Posted in: by Richard T. Jameson, Contributors, Film Reviews

Review: Sacco and Vanzetti

[Originally published in Movietone News 26, October 1973]

When challenged that the American and rightwing villains in his State of Siege were too thoroughly villainous and the leftwing revolutionaries too absurdly decent and clean-cut, Costa-Gavras disingenuously replied that he saw nothing terribly wrong in that: why shouldn’t the Left indulge itself with black-and-white entertainments when the Right had been doing so for years? Sacco and Vanzetti can cop the same plea, but it has plenty more to recommend it. John Simon named the film on his 1971 Ten Best List because, he maintained, it dramatically brought to light a reprehensible miscarriage of justice callously perpetrated by officials of the government which ought never be forgotten.

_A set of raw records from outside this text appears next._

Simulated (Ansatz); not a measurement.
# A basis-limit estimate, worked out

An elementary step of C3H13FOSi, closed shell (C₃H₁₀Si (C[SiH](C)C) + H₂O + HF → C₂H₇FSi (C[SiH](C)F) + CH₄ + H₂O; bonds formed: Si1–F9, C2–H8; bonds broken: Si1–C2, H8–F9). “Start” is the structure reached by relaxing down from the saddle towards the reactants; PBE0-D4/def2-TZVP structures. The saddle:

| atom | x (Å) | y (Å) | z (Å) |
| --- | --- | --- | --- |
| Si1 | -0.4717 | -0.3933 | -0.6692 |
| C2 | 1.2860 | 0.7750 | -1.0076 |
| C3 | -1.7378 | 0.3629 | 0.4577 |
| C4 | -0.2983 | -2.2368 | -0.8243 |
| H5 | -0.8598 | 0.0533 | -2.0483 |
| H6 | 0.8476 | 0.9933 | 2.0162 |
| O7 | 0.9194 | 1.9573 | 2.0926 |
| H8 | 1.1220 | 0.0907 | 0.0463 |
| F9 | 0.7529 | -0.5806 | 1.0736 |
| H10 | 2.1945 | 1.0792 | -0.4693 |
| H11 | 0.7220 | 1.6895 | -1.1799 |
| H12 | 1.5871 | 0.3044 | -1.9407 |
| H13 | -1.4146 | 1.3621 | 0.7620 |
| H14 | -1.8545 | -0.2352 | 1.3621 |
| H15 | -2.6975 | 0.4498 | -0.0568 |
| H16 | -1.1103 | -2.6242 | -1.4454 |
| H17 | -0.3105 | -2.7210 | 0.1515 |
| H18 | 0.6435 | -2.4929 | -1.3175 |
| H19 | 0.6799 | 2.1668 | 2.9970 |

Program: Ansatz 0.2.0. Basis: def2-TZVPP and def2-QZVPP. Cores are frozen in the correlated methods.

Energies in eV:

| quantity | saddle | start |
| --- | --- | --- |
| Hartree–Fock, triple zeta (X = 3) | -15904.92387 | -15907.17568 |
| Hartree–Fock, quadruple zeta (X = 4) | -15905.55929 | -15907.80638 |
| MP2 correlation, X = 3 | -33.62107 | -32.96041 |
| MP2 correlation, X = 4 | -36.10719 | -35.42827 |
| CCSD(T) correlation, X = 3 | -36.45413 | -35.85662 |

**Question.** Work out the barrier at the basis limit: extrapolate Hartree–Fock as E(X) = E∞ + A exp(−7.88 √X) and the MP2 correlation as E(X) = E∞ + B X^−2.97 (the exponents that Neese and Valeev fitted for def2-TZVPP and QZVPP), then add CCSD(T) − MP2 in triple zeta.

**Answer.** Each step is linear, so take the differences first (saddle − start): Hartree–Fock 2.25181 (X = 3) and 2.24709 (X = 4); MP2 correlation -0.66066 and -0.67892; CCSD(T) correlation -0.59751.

Most of the time Giuliano Montaldo builds his historical reconstruction out of image-facts that fairly bludgeon the viewer into shock. But never into incredulity: the appalling thoroughness of the documentation mitigates against that. The film’s narrative tactics involve keeping the audience in partial darkness. With some vague, rather legendary notion of the case lurking behind us, we watch as Niccola Sacco and Bartolomeo Vanzetti, two politically dedicated but socially benign immigrants, are taken into custody in the early Twenties, accused of participating in a payroll robbery and a couple killings, and hounded toward martyrdom. We see the crime itself at first in abrupt, impressionistic glimpses that implicitly undercut the value of the witnesses’ testimony before the trial lawyers have even begun to do the same. We have little chance to relate the case to anything outside itself; it becomes a purely theatrical instance of history-as-melodrama further abstracted from reality by the penchant of spokesmen on the Left as well as the Right for treating the defendants as social symbols rather than men accused of a crime.

Within this mode some powerful things are privileged to occur: both defendants make a number of mesmerizingly eloquent statements in the course of the trial and thereafter, even though at least one, Sacco (Riccardo Cucciolla), had been pointedly characterized earlier as barely competent in English; far from weakening the film or even calling for a generous suspension of disbelief, this tends to operate in validation of the unspoken idea that any man may find greatness within himself when held in the crucible of seven years’ trial-by-ordeal. On the bad guys’ side Geoffrey Keen as the trial judge and the hawk-nosed Gustav von Seyffertitz type cast as the governor seem to be auditioning for an underground comic strip; but the fastidious Cyril Cusack, as the prosecutor, permits glimpses of a pathological, personal motivation behind his behavior as the government’s key hatchet man. Like many (righteous or selfrighteous) didactic artists, Montaldo is occasionally devious (or, more likely, blind to his own susceptibility), as when he juxtaposes Sacco’s moving letter to his son against abstract newsreel footage of a confrontation between police and anarchists—shortly after condemning the prosecution for providing the jury with photos of a similar event while Sacco was giving otherwise innocuous testimony on the witness stand. And his admirable method of letting the awful facts speak for themselves is regrettably abandoned when the archangel of leftwing sentimentality, Joan Baez, is rung in anachronistically on the soundtrack to invite the audience into a passionate singalong.

RTJ

SACCO AND VANZETTI
Direction: Giuliano Montaldo. Screenplay: Fabrizio Onofri, Montaldo. Cinematography: Silvano Ippoliti. Music: Ennio Morricone; songs by Joan Baez and Morricone, sung by Baez.
The Players: Riccardo Cucciolla, Gian Maria Volonté, Cyril Cusack, Milo O’Shea, Geoffrey Keen, William Prince.